Then there is the Hall of Fame. The one at the National Museum of Racing in Saratoga Springs, NY Just the other day it was announced that four more horses would be joining the roster of immortals. The grass miller Tepin was an international star. Hillsdale won a pile of major dirt stakes from seven to 10 furlongs against Hall of Famers and champions. Royal Heroine beat on the boys whenever she was asked. Beholder did everything short of curing the common cold. They make for a brilliant bunch, and we were lucky to have them.
There were four equine Hall of Fame nominees who were not elected because they were not named on at least 50% (plus one) of the 148 ballots cast. Three of those who were champion females—Havre de Grace, Blind Luck, and Rags to Riches—and the fourth was the sprinter, Kona Gold.

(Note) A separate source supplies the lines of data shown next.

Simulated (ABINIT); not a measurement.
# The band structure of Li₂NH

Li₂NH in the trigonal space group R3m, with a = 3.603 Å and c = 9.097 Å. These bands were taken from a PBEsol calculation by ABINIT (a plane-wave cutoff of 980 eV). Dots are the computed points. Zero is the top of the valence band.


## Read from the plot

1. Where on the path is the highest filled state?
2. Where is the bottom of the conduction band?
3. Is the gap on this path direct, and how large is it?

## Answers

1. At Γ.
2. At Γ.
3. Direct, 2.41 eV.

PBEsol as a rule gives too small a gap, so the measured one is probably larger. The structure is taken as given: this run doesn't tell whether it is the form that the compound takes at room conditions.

Hall of Fame voting is a deeply subjective exercise. Some candidates are first ballot slam dunks, while others need years for their accomplishments to marinate in the minds of the selection panel. Some voters cling to a rigid set of standards that draw a line somewhere around the level of Citation, Secretariat, and Man o’ War. Others see the Hall of Fame as a symphony of many parts, charged with telling the sweeping story of the sport. Takes both kinds.
However, when it comes to entering the Hall of Fame, there has evolved a clear pattern of prejudice. Beginning with the first class of 1955, there have been 129 male horses who raced on the flat inducted. Of those 129, exactly two of them are unapologetic sprinters.
Sure, sure, I know. Forego could sprint, Precisionist could sprint, Coaltown could sprint, Tom Fool could sprint, and Dr. Fager could sprint. Man, could The Doctor sprint. But sprinting for such all-purpose Hall of Famers was a daliance, something they could do in addition to the other stuff, like Rosey Grier’s needlepoint, or Michael Jordan’s baseball career.
Thankfully, the great sprinting females are fairly well-represented in the Hall of Fame, beginning with that Texas flash, Pan Zareta, on through Affectionately and Ta Wee, to more recent practitioners of the craft—Safely Kept, Xtra Heat, and My Juliet . Among males, however, there have been only two deemed Hall of Fame worthy:
Roseben and Housebuster.
Roseben was the weight-packing behemoth of the early 20th century who started 111 times and won 52 races, 51 at less than a mile. Through one stretch in 1905, Roseben won 12 of 14 sprints, four of them under 140 pounds or more.
Housebuster is the two-time Eclipse Award champion of 1990-91 who won 15 of 22 starts for Jimmy Croll and owner Bob Levy. Just because he could, Housebuster also stirred in three stake wins in mile races among his 11 wins at six and seven furlongs.
They are lonely. They need company. Sprinters deserve the same consideration as classic colts and older middle-distance stars. The Thoroughbreds who do it best and longest are blessed with a network of quick twitch muscles and a taste for the jugular that sets them apart. And with not much more than a minute to get the job done, there is no room for the slightest error. This is not to call for an equal opportunity clause in the Hall of Fame process, or the imposition of a quota system. This is a plea to at least recognize at the Hall of Fame level that sprinting consistently against top company is a difficult game.
As for Kona Gold, the memories are still fresh for those of us lucky enough to have watched in person as he performed for our pleasure over parts of six seasons. Failing once again this year to gain entry in the Hall of Fame does nothing to dim those memories. He will be in the Hall one day, hopefully sooner than later, and the Hall will be better for his presence.